Last week, the Federal Circuit decided to consider, en banc, whether the Supreme Court’s 2007 KSR decision regarding obviousness overruled the Federal Circuit’s decades-old Rosen and Durling tests for design patents, setting in motion a potential lowering of the bar for obviousness.

The framework for determining whether a design patent is obvious traces back to two decisions from the eighties and nineties. In re Rosen, 673 F.2d 388 (CCPA 1982), established what constitutes a primary reference for assessing whether a design patent is obvious. For a reference to qualify as a primary reference under Rosen, the reference needs to show design characteristics that are “basically the same” as the claimed design. Durling v. Spectrum Furniture Co., 101 F.3d 100 (Fed. Cir. 1996), established the following two-part test for obviousness of design patents based on the standard set forth in Rosen: (1) whether there is a primary reference (a “Rosen reference”) with characteristics that are “basically the same” as the claimed design by discerning the visual impression of the design as a whole; and (2) if there is a Rosen reference, whether an ordinary designer would have modified the Rosen reference to create a design with the same overall visual appearance as the claimed design?

The Federal Circuit’s decision to grant en banc review stems from a Patent Trial and Appeal Board (“PTAB”) decision in a post-grant review (“PGR”) of U.S. Patent No. D855,508 S (the “’508 patent”). In particular, in April of 2020, LKQ Corporation and Keystone Automotive Industries, Inc. (“Petitioners”) filed a petition for PGR of the sole claim of GM Global Technology Operations LLC’s ’508 patent for a vehicle front skid bar. Petitioners asserted three grounds of unpatentability, including one ground of anticipation and two grounds of obviousness.
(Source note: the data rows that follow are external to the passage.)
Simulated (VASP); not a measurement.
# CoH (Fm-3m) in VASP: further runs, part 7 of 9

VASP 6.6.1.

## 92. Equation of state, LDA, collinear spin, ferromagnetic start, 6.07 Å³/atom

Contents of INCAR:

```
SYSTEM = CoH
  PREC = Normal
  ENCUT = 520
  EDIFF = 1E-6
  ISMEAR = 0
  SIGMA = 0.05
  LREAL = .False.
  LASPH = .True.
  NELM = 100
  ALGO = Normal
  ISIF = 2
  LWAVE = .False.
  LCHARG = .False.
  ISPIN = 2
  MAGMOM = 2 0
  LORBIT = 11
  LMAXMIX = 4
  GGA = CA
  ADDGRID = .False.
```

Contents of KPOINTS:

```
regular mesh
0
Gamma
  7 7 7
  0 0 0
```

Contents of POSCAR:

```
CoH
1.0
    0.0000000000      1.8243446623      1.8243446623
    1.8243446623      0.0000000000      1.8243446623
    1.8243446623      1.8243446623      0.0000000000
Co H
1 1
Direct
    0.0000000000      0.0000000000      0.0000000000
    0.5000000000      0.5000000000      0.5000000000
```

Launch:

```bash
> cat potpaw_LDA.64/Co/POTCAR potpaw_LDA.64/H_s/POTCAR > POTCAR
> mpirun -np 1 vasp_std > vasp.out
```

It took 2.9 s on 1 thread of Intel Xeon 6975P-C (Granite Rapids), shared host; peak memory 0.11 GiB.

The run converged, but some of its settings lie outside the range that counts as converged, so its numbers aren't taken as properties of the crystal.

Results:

The PTAB instituted trial but ultimately found that Petitioners had “not demonstrated by a preponderance of the evidence that the sole claim of the ’508 patent [wa]s anticipated or would have been unpatentable.”

Petitioners appealed and argued “that the Supreme Court’s decision in KSR [International Co. v. Teleflex, Inc., 550 U.S. 398 (2007)] implicitly overruled the long-standing Rosen and Durling tests for obviousness of design patents, and therefore the Board’s decision applying such tests must at least be vacated and remanded.”

In January 2023, a Federal Circuit panel in a per curiam decision affirmed the PTAB’s decision and declined to overrule Rosen or Durling. The panel explained that “KSR did not involve or discuss design patents, which is the type of patent we have here before us and that was addressed by Rosen and Durling.” The panel further explained as follows:

And we note that in the more than fifteen years since KSR was decided, this court has decided over fifty design patent appeals. In these appeals, this court has continually applied Rosen and Durling just as it had in the decades preceding. Notably, the correctness of our current law in light of KSR was raised in only two of those over fifty appeals, only tangentially, and not addressed in our decisions in those two cases. This challenge is therefore an outlier.

Despite the panel’s assertion that Petitioner’s challenge was “an outlier,” the Federal Circuit granted Petitioners’ petition for rehearing en banc. The Federal Circuit posed the following questions for briefing:

A. Does KSR International Co. v. Teleflex Inc., 550 U.S. 398 (2007), overrule or abrogate In re Rosen, 673 F.2d 388 (CCPA 1982), and Durling v. Spectrum Furniture Co., Inc., 101 F.3d 100 (Fed. Cir. 1996)?

B. Assuming that KSR neither overrules nor abrogates Rosen and Durling, does KSR nonetheless apply to design patents and suggest the court should eliminate or modify the Rosen-Durling test? In particular, please address whether KSR’s statements faulting “a rigid rule that limits the obviousness inquiry,” 550 U.S. at 419, and adopting “an expansive and flexible approach,” id. at 415, should cause us to eliminate or modify: (a) Durling’s requirement that “[b]efore one can begin to combine prior art designs . . . one must find a single reference, ‘a something in existence, the design characteristics of which are basically the same as the claimed design,’” 101 F.3d at 103 (quoting Rosen, 673 F.2d at 391); and/or (b) Durling’s requirement that secondary references “may only be used to modify the primary reference if they are ‘so related to the primary reference that the appearance of certain ornamental features in one would suggest the application of those features to the other,’” id. at 103 (quoting In re Borden, 90 F.3d 1570, 1575 (Fed. Cir. 1996)) (internal alterations omitted).

C. If the court were to eliminate or modify the Rosen-Durling test, what should the test be for evaluating design patent obviousness challenges?

D. Has any precedent from this court already taken steps to clarify the Rosen-Durling test? If so, please identify whether those cases resolve any relevant issues.

E. Given the length of time in which the Rosen-Durling test has been applied, would eliminating or modifying the design patent obviousness test cause uncertainty in an otherwise settled area of law?

F. To the extent not addressed in the responses to the questions above, what differences, if any, between design patents and utility patents are relevant to the obviousness inquiry, and what role should these differences play in the test for obviousness of design patents?

The Federal Circuit invited the views of the United States as amicus curiae. Based on previous appeal timeframes, a decision may be expected in mid-to-late 2024.